From a wider perspective, this price pressure has had a sizeable impact on the nature of development in the city. According to a 2008 World Bank report, in the year 2000, almost 60% of inhabitants in greater Cairo lived in informal settlements built since 1950. Furthermore, the population of these areas was growing at a rate of 3.2% per annum against an increase of less than 1% in “formal” areas of the city. This uneven rate of development makes urban planning increasingly difficult.
The phenomenon is not quite the same in Gulf cities such as Doha and Abu Dhabi. However, in these urban areas, there has also been significant pressure placed on real estate markets as a consequence of an influx of people and capital. Abu Dhabi’s population grew at a rate of about 4% per annum between 2001 and 2009, before the full effects of the global financial crisis were felt. Likewise, the emirate’s economy, largely fuelled by the capital city itself, grew at a rate of 9% in real terms between 2001 and 2009. This put significant pressure on the city’s housing supply and led to a steep rise in real estate prices.
According to the Abu Dhabi Urban Planning Council, the city had a housing shortage of about 48,400 units in 2009, which was expected to decline to around 26,300 units by 2013.
AFFORDABLE HOUSING: This is likely to be good news for developers, who will see bigger margins as the result of the strong demand. On the other hand, rising prices have generated questions about affordability. However, it is not necessarily the case that there will always be a tension between private sector developers looking for maximum returns and government institutions trying to ensure an adequate living standard for its inhabitants.

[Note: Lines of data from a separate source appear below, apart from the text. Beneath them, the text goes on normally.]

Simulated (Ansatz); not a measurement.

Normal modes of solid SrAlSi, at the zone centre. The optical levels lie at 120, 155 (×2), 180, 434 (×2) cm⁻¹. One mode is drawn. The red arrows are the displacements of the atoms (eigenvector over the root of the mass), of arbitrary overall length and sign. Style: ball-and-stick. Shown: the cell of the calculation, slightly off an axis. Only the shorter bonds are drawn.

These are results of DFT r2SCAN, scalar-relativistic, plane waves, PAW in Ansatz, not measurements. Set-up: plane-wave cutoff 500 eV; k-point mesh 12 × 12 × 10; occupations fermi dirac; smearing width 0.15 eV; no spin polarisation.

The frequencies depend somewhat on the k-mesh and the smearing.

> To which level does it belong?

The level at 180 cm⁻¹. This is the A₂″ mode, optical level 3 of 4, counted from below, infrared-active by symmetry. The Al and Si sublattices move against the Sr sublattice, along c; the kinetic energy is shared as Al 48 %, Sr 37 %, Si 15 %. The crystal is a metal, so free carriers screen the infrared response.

As Geoffrey Payne, an independent consultant for the Washington, DC-based World Bank, told OBG, “Obviously developers want to make money with minimum risk, but there are many examples of public-private partnerships around the world that have been profitable and at the same time aided development. There is not necessarily a conflict between the private sector and planners.”
NEW APPROACH: As an example, Payne cites the first London Plan, released in 2004 by Ken Livingstone, then mayor of London, which mandated that 50% of all new housing had to be affordable.
Such measures not only have the explicit benefit of supporting affordable accommodation for the majority of middle- and lower-class city dwellers, but they can also act as a means of cooling real estate markets that may be overheating.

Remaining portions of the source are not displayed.